> Visualize data
### Filter data
Use the `Filter data` box to select (or omit) specific sets of rows from the data. See the help file for _Data > View_ for details.
### Plot-type
Select the plot type you want. For example, with the `diamonds` data loaded select `Distribution` and all (X) variables (use CTRL-a or CMD-a). This will create a histogram for all numeric variables and a bar-plot for all categorical variables in the data set. Density plots can only be used with numeric variables. Scatter plots are used to visualize the relationship between two variables. Select one or more variables to plot on the Y-axis and one or more variables to plot on the X-axis. If one of the variables is categorical (i.e., a {factor}) it should be specified as an X-variable. Information about additional variables can be added through the `Color` or `Size` dropdown. Line plots are similar to scatter plots but they connect-the-dots and are particularly useful for time-series data. Surface plots are similar to `Heat maps` and require 3 input variables: X, Y, and Fill. Bar plots are used to show the relationship between a categorical (or integer) variable (X) and the (mean) value of a numeric variable (Y). Box-plots are also used when we have a numeric Y-variable and a categorical X-variable. They are more informative than bar charts but also require a bit more effort to evaluate.

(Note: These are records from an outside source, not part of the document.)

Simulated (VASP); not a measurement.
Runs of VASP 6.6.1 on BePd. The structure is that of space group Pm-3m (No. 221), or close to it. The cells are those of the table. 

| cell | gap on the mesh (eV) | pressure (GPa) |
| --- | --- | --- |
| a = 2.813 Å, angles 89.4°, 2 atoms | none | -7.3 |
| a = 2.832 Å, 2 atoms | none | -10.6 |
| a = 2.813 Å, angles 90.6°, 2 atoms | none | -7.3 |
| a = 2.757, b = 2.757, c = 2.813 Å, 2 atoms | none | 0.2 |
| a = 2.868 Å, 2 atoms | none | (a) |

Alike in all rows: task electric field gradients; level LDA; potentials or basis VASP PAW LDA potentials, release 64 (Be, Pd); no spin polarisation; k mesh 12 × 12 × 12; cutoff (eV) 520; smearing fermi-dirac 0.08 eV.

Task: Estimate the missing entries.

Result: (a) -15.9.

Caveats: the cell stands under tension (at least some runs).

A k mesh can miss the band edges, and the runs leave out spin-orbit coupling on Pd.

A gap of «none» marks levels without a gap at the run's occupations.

> Note that when a categorical variable (`factor`) is selected as the `Y-variable` in a Bar chart it will be converted to a numeric variable if required for the selected function. If the factor levels are numeric these will be used in all calculations. Since the mean, standard deviation, etc. are not relevant for non-binary categorical variables, these will be converted to 0-1 (binary) variables where the first level is coded as 1 and all other levels as 0. For example, if we select `color` from the `diamonds` data as the Y-variable, and `mean` as the function to apply, then each bar will represent the proportion of observations with the value `D`.
### Box plots
The upper and lower "hinges" of the box correspond to the first and third quartiles (the 25th and 75th percentiles) in the data. The middle hinge is the median value of the data. The upper whisker extends from the upper hinge (i.e., the top of the box) to the highest value in the data that is within 1.5 x IQR of the upper hinge. IQR is the inter-quartile range, or distance, between the 25th and 75th percentile. The lower whisker extends from the lower hinge to the lowest value in the data within 1.5 x IQR of the lower hinge. Data beyond the end of the whiskers could be outliers and are plotted as points (as suggested by Tukey).
In sum:
1. The lower whisker extends from Q1 to max(min(data), Q1 - 1.5 x IQR)
2. The upper whisker extends from Q3 to min(max(data), Q3 + 1.5 x IQR)
where Q1 is the 25th percentile and Q3 is the 75th percentile. You may have to read the two bullets above a few times before it sinks in. The plot below should help to explain the structure of the box plot.
Source
### Sub-plots and heat-maps
`Facet row` and `Facet column` can be used to split the data into different groups and create separate plots for each group.
If you select a scatter or line plot a `Color` drop-down will be shown. Selecting a `Color` variable will create a type of heat-map where the colors are linked to the values of the `Color` variable. Selecting a categorical variable from the `Color` dropdown for a line plot will split the data into groups and will show a line of a different color for each group.
### Line, loess, and jitter
To add a linear or non-linear regression line to a scatter plot check the `Line` and/or `Loess` boxes. If your data take on a limited number of values, `Jitter` can be useful to get a better feel for where most of the data points are located. `Jitter`-ing simply adds a small random value to each data point so they do not overlap completely in the plot(s).
### Axis scale
The relationship between variables depicted in a scatter plot may be non-linear. There are numerous transformations we might apply to the data so this relationship becomes (approximately) linear (see _Data > Transform_) and easier to estimate using, for example, _Model > Estimate > Linear regression (OLS)_. Perhaps the most common data transformation applied to business data is the (natural) logarithm. To see if log transformation(s) may be appropriate for your data check the `Log X` and/or `Log Y` boxes (e.g., for a scatter or bar plot).
By default the scale of the Y-axis is the same across sub-plots when using `Facet row`. To allow the Y-axis to be specific to each sub-plot click the `Scale-y` check-box.
### Flip axes
To switch the variables on the X- and Y-axis check the `Flip` box.
### Plot height and width
To make plots bigger or smaller adjust the values in the height and width boxes on the bottom left of the screen.
### Keep plots
The best way to keep/store plots is to generate a `visualize` command by clicking the report () icon on the bottom left of your screen or by pressing `ALT-enter` on your keyboard. Alternatively, click the icon on the top right of your screen to save a png-file to disk.
### Customizing plots in _Report > Rmd_
To customize a plot first generate the `visualize` command by clicking the report () icon on the bottom left of your screen or by pressing `ALT-enter` on your keyboard. The example below illustrates how to customize a command in the _Report > Rmd_ tab. Notice that `custom` is set to `TRUE`.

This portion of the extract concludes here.